As the holiday season swings into full gear, providers of poultry, champagne, and cheese brace themselves for the best – or worst – time of the year. So it feels like the right time to produce a series of industry reports about the agricultural food business in France, the US, Germany and Ireland – and its future. Which is exactly what we did. The agrifood sector is a 4 trillion dollar a year industry but these are not easy times. The ongoing decline in food prices could translate into price pressure on farmers, and even producers and retailers. [more]
Our economists believe that Investment and exports should serve as the French industry’s bread and butter.
Why? France employs a predominantly-cooperative model. With revenues reaching EUR85bn in 2014, members enjoy some serious clout and bargaining power. Yet a lack of investment coordination hampers exports, which is a mere 7% of coops’ revenue.
And there’s another problem to tackle. Value creation is shifting from agricultural producers to services and retail.
With margins decreasing by six percentage points in ten years due to deflationary pressures and changing consumption patterns, the drive to boost exports relies on one crucial element: investment spending. This should increase by two percentage points in 2016. So we expect exports to rise by +EUR5bn and amount to EUR61.2bn net year.
Germany faces its own unique set of challenges. The agrifood business model is under pressure from discounters and lower consumer spending on food (EUR2bn lost in a decade). Exporters specializing in meat and dairy products face sharp price decline.
Solution? Invest in higher value-added products such as organic food for both the domestic and export markets. Organic retail sales in Germany are forecasted to gain EUR4bn (+50%) by 2018.

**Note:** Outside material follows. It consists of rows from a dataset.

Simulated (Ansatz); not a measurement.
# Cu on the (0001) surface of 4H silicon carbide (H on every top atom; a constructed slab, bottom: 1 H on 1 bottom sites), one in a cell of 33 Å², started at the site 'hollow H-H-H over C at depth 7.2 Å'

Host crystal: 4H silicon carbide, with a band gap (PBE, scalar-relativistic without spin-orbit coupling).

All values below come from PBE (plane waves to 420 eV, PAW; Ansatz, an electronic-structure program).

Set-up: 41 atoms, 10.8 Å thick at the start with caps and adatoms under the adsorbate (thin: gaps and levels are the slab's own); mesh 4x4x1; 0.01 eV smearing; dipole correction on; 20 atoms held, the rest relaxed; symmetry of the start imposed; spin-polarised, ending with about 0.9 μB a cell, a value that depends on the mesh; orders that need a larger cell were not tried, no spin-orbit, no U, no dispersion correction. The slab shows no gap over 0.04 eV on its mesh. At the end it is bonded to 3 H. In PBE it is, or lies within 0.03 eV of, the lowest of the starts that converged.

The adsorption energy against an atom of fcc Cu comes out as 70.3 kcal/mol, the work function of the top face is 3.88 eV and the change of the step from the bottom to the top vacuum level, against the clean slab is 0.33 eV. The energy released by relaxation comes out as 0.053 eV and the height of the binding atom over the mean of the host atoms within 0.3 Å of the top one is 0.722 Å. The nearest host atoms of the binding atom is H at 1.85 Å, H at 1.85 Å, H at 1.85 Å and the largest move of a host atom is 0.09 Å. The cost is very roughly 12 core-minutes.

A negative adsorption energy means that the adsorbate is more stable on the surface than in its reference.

Next up: Ireland, the land of gourmet grass and creamy butter.
Agrifood is the country’s largest sector, contributing to 25% of manufacturing sales, two thirds of manufacturing employment and 12% of total Irish exports. Robust local demand and high openness to foreign trade buoy producers.
Last but definitely not least, the U.S. The world’s number one agrifood exporter (and importer) is weighed down by low commodity prices. But the sector’s strong financial standing should help it pass through this temporary lull. Export gains, for example, could grow by USD 20 billion to USD 175 billion in 2015-16.
A diversified portfolio of both products and customers really does help.
And there is another reason for American optimism. Meat and dairy exports have grown +7% annually over the last years and this momentum should hold.
Thanks to whom? Good old Europe, at least in part. The lifting of EU dairy quotas in 2015 makes global markets more open to American T-bones and Philadelphia cheese.